How Confidence and Prediction intervals work
Learning it the easy way
Confidence Intervals
Confidence Intervals are estimates that are calculated from sample data to determine ranges likely to contain the population parameter(mean, standard deviation)of interest. For example, if our population is (2,6), a confidence interval of the mean suggests that the population mean is likely between 2 and 6. And how confidently can we say this? Obviously 100%, right? Because we know all the values and we can calculate it very easily.
But in real-life problems, this is not the case. It is not always feasible or possible to study the whole population. So what do we do? We take sample data. But can we rely on one sample? No, because different samples from the same data will produce different mean.

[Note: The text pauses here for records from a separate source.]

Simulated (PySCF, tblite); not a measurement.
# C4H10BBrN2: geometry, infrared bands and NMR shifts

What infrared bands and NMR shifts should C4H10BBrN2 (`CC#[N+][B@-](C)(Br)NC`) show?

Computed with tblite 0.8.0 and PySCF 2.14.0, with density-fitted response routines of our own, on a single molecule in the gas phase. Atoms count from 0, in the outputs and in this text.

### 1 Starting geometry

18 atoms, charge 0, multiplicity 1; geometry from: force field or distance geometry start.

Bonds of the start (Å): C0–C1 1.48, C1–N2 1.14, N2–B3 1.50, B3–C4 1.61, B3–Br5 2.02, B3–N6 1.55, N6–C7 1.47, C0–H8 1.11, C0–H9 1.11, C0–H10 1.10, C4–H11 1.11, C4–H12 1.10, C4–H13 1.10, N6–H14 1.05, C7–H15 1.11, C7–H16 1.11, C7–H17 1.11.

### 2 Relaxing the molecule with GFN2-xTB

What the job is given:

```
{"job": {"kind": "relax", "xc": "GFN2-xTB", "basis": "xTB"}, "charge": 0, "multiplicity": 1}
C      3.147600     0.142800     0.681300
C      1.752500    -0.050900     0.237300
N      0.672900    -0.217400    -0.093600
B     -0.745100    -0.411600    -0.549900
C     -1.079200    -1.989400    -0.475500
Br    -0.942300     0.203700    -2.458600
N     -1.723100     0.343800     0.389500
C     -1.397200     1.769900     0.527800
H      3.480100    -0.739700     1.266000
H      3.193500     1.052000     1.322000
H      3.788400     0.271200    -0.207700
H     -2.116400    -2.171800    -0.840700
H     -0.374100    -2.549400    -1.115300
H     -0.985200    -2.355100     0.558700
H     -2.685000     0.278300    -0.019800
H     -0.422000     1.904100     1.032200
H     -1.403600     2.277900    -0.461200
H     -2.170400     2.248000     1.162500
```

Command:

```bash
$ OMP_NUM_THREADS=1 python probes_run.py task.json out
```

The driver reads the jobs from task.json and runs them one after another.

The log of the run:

So we take numerous random samples (from the same population) and calculate confidence intervals for each sample and a certain percentage of these ranges will contain the true population parameter.
This certain percentage is called the confidence level. A 95% confidence level means that out of 100 random samples taken, I expect 95 of the confidence intervals to contain the true population parameter.
Still, Confused? Let’s understand this through an example.
Suppose you work at a sports goods company that manufactures basketballs. There are several manufacturing plants and each plant produces 10,000 balls every day. You have to test the balls before the company packages and ships them off.
One of the standard industry procedure is to check the 1st bounce height of the balls. Your colleague suggests to take a random sample (from the same manufacturing plant) and form a confidence interval around the mean bounce height.
You take 100 balls, drop them from the first floor of your office and measure the mean bounce and the 95% confidence interval for the mean bounce is 110–120 cms. I can say that I am 95% confident that the mean bounce height of all the basketballs (the entire population from one plant) falls in this range.
Caution: It does not mean that 95% of the time, the bouncing height will be in this range.
As we can see in this picture above, there are 100 confidence intervals for 100 different samples. The red line is the true value of the population. 95 of these intervals contain the true value, the other 5 do not.
Some important considerations:
- As we draw larger and larger samples, our confidence interval becomes narrower. A larger sample will reduce the sampling error, give more precise estimates and thus smaller intervals. Suppose, you decide to test 5000 balls, you’ll get a better estimate of the range of bouncing height.
- As we increase the confidence level, say from 95% to 99%, our range becomes wider. It may sound counter-intuitive but think about it. To have more confidence that an interval contains the true parameter, the range should be wider. e.g I can be 100% confident that the bouncing height of the ball is 0 to infinity.
I hope you got an idea of confidence intervals, now let's see what prediction intervals are.
Prediction Intervals
What happens after fitting a regression model? We predict the value of the dependent variable.
The range that likely contains the value of the dependent variable for a single new observation given specific values of the independent variables, is the prediction interval.
Let’s take the earlier example of basketball to understand this concept.
Suppose, using a regression model (often linear regression) and given specific values of independent variables like rubber material, stitching type (based on the basketballs already produced), we train our model. This model now predicts a prediction interval of 105–125 cm. We can now be 95% confident that the bounce height of the next basketball produced with the same settings will lie in this range.
Note that we are not predicting the mean here rather an individual value, so there’s greater uncertainty involved and thus a prediction interval is always wider than the confidence interval.
Prediction intervals can be often confused with confidence intervals. They are related but the two processes have different calculations and purposes.
The prediction interval predicts in what range a future individual observation will fall, while a confidence interval shows the likely range of values associated with some statistical parameter of the data, such as the population mean.
I hope you enjoyed reading about CI and PI and learned something out of it.